Over the last few months, I’ve been talking about the fact that our real business—or, at least, our business moving forward—is selling not the products but, rather, the experience of making music, at least in terms of our mindset and approach to our customers. So, imagine my surprise when I heard “Shark Tank” billionaire Mark Cuban declare that selling “experiences”—immersive, high-quality, first-person, non-Web experiences—is trending like mad. The Delusional Me would assume he’d been reading my column, but I know we’re just tapping into the same stream of the zeitgeist. (Except he has, like, a billion dollars more than me, plus an army of consultants and staff to capitalize on this insight.)

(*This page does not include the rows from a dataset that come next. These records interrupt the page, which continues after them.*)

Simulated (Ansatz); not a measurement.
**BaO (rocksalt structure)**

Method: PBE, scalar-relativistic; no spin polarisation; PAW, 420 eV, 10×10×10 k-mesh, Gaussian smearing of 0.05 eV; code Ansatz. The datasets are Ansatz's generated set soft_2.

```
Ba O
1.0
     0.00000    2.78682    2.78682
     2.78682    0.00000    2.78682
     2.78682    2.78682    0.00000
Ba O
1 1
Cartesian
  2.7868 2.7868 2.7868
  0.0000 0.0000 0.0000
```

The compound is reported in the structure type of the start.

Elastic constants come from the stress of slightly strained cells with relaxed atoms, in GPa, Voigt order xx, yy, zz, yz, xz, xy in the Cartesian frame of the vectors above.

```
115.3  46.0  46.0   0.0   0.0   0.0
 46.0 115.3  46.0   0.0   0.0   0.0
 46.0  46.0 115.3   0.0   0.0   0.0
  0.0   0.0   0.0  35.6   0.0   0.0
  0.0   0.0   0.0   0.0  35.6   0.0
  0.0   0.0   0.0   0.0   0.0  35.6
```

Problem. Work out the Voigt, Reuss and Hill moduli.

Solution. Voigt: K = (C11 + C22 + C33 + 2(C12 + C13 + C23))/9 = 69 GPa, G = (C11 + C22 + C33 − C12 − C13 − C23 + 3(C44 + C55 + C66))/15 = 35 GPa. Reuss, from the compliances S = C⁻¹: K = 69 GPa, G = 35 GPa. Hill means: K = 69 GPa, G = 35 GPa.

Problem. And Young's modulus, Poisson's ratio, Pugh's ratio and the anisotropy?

Nonetheless, it’s a good time to be selling experience. Despite the hordes of people walking around towns staring at the devices in their hands, a large and growing segment of consumers is looking for first-person life experiences…and not simply as entertainment. The catchphrase concept of a personal “bucket list” has been embraced by more than just boomers concocting a Kerouac-inspired to-do list. Every week, I hear people in their 30s invoking the term to explain why they want to take up an instrument. But the people I talk to aren’t meekly asking for some help and a few lessons. They anticipate an ongoing relationship with music, not just dipping in their toe long enough to learn Fur Elise and check it off.
That doesn’t mean we can park them in a lesson room and collect the money in perpetuity. The trend demands high quality, interactive experiences. Although a good teacher can certainly help and inspire them, a weekly half-hour lesson is far from immersive. Their “music experience” can have the lesson room as the hub, but it must extend out in all directions: practice, socializing with others sharing their interest, playing in a group, attending live performances, trying out products, etc.—all the things an engaged music consumer likes to do. They’ll certainly find some of this themselves, but the more the store can provide, the stronger the bond between that person and the store becomes. (And the greater the likelihood they will continue to play, and to enjoy the experience long term.) That bond with the store also increases the chance of additional purchases, while decreasing the need to look elsewhere for enrichment of the experience.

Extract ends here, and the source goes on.